BLOOMFIELD, Conn.--(BUSINESS WIRE)--Feb. 13, 2012-- Kaman Corporation (NYSE: KAMN) today announced that it is changing its policy for recognizing pension expense.
Previously, for its non-contributory qualified defined benefit pension plan (“Qualified Pension Plan”), the Company used a market-related value of plan assets reflecting changes in the fair value of plan assets amortized over a four-year period. Under the new accounting method, the market-related value of plan assets reflects the actual change in the fair value of the plan assets for the year. While the historical policy of recognizing pension expense is acceptable, the Company believes that the new policy is preferable as it eliminates the delay in recognition of the change in fair value of plan assets for the calculation of the market-related value of plan assets.

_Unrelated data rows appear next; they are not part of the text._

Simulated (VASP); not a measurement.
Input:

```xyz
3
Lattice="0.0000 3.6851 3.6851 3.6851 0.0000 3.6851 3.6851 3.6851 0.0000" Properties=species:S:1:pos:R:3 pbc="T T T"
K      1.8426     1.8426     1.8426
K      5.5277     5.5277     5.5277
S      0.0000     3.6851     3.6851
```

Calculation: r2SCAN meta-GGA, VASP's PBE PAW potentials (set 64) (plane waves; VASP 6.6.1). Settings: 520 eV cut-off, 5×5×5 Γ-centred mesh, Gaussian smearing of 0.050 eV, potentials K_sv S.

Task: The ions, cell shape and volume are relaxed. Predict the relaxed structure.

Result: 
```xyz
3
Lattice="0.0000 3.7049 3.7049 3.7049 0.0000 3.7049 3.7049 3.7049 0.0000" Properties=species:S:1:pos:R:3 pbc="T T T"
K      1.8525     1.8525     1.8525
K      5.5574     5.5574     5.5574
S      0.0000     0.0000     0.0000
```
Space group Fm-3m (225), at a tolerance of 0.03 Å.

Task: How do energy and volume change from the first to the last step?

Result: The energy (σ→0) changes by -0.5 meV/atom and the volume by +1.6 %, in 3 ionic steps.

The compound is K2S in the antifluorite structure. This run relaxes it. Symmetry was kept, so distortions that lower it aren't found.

“The new method, adopted in the fourth quarter of 2011, will provide greater transparency to the Company’s underlying operating results,” commented William Denninger, Senior Vice President and CFO. “This change will have no impact on the Company’s cash flow or pension benefits for employees and retirees.”
The change in accounting has been applied retrospectively to prior periods. The new accounting policy has reduced net income previously reported for 2010 by approximately $2.7 million (or $0.11 per diluted share) and reported net income in 2009 by approximately $7.7 million (or $0.30 per diluted share). The impact on the three quarters already reported in 2011 has been an increase to net income of $1.8 million (or $0.07 per diluted share). The table below illustrates the quarterly effect on previously reported earnings per share for 2010 and 2011.
As a result of this accounting change full year 2011 pension expense is now expected to be $3.9 million lower, on a pre-tax basis, than previous expectations. This will result in an anticipated increase to full year 2011 net earnings of $2.4 million (or $0.09 per diluted share).
The change in accounting will be applied retrospectively to the consolidated financial statements. The impact of all adjustments made to the consolidated financial statements will be summarized in the Notes to Consolidated Financial Statements in the Company’s annual report on Form 10-K expected to be filed on February 27, 2012.
About Kaman Corporation
Kaman Corporation, founded in 1945 by aviation pioneer Charles H. Kaman, and headquartered in Bloomfield, Connecticut conducts business in the aerospace and industrial distribution markets. The company produces and/or markets widely used proprietary aircraft bearings and components; complex metallic and composite aerostructures for commercial, military and general aviation fixed and rotary wing aircraft; aerostructure engineering design analysis and FAA certification services; safe and arm solutions for missile and bomb systems for the U.S. and allied militaries; subcontract helicopter work; and support for the company’s SH-2G Super Seasprite maritime helicopters and K-MAX medium-to-heavy lift helicopters. The company is a leading distributor of industrial parts, and operates more than 200 customer service centers and five distribution centers across North America. Kaman offers more than four million items including bearings, mechanical power transmission, electrical, material handling, motion control, fluid power, automation and MRO supplies to customers in virtually every industry. Additionally, Kaman provides engineering, design and support for automation, electrical, linear, hydraulic and pneumatic systems as well as belting and rubber fabrication, customized mechanical services, hose assemblies, repair, fluid analysis and motor management.